SINGAPORE: Oil prices settled up by more than $3 a barrel on Friday, supported by tight supply, as the market balanced fears of slower demand from cooling US economic activity with supply uncertainty.
Brent crude settled up $3.07, or 2.8 percent, at $113.12 a barrel. US West Texas Intermediate is currently priced at $3.35, or 3.2 percent, at $107.62.
Crude futures slipped back into sell mode after US manufacturing and services PMIs came in well below expectations, along with a downswing in Germany’s manufacturing data, said Stephen Innes, managing partner at SPI Asset Management.
“Under these conditions, higher crude oil prices will become super sensitive to any perceived or otherwise increased supply inputs,” Innes said, noting signs of Russian crude hitting the oil complex and mounting pressure on the Organization of the Petroleum Exporting Countries and its allies, known as OPEC+, to boost output.
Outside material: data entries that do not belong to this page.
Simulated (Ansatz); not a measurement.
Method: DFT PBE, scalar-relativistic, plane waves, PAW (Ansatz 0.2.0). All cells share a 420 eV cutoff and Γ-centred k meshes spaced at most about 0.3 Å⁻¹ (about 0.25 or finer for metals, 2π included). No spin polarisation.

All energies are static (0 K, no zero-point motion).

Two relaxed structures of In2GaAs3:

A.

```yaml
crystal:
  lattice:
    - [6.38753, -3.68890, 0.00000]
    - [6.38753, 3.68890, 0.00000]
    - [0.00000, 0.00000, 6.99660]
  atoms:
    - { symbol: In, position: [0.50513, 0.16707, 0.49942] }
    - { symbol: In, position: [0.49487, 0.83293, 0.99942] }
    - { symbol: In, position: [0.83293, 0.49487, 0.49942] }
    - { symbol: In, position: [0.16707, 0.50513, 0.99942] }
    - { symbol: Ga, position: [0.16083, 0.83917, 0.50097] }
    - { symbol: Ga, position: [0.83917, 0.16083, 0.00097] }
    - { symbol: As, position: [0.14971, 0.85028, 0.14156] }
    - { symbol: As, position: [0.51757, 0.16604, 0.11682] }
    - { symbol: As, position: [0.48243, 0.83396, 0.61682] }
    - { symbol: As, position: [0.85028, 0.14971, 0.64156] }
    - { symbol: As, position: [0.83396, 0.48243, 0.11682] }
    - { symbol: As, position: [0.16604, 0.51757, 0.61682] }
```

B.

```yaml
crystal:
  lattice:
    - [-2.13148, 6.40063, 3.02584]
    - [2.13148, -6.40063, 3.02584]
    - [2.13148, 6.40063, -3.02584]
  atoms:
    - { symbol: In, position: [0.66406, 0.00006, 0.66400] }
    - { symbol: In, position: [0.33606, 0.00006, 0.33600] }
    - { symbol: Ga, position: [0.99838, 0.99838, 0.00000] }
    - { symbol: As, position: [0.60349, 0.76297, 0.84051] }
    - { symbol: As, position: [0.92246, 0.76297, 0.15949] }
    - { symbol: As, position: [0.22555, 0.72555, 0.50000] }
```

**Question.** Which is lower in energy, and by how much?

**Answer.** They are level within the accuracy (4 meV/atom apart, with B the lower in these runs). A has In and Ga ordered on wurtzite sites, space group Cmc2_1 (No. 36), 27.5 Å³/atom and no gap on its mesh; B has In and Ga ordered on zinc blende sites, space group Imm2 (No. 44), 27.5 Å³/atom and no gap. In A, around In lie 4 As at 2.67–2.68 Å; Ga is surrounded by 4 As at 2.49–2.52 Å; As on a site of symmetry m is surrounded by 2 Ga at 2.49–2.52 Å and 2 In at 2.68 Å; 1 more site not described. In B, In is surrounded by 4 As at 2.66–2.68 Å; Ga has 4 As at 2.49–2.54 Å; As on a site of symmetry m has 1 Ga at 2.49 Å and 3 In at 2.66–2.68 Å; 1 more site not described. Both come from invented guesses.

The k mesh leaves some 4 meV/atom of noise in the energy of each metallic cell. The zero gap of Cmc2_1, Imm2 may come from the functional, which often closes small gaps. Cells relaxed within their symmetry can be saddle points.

OPEC+ will likely stick to a plan for accelerated output increases in August in hopes of easing crude prices and inflation as US President Joe Biden plans to visit Saudi Arabia, sources said.
OPEC+ agreed at its last meeting on June 2 to boost output by 648,000 barrels a day in July, or 7 percent of global demand, and by the same amount in August, up from the initial plan to add 432,000 barrels per day a month over three months until September.
The move followed months of pressure from the West to address global energy shortages worsened by Western sanctions on Russia over its invasion of Ukraine and was welcomed by Washington.
However, the group has struggled to hit the monthly increase targets due to underinvestment in oilfields by some OPEC members and, more recently, losses in Russian output.
Official weekly estimates for US oil inventories were scheduled to be released on June 23 but technical problems will delay those figures until this week, the US Energy Information Administration said, without giving a specific timeline.
OPEC+ holds its next meeting on June 30, when it will most likely focus on August output policies.
“OPEC+ is not going to change the plans at this month's meeting,” an OPEC+ source said. Four other sources made similar remarks.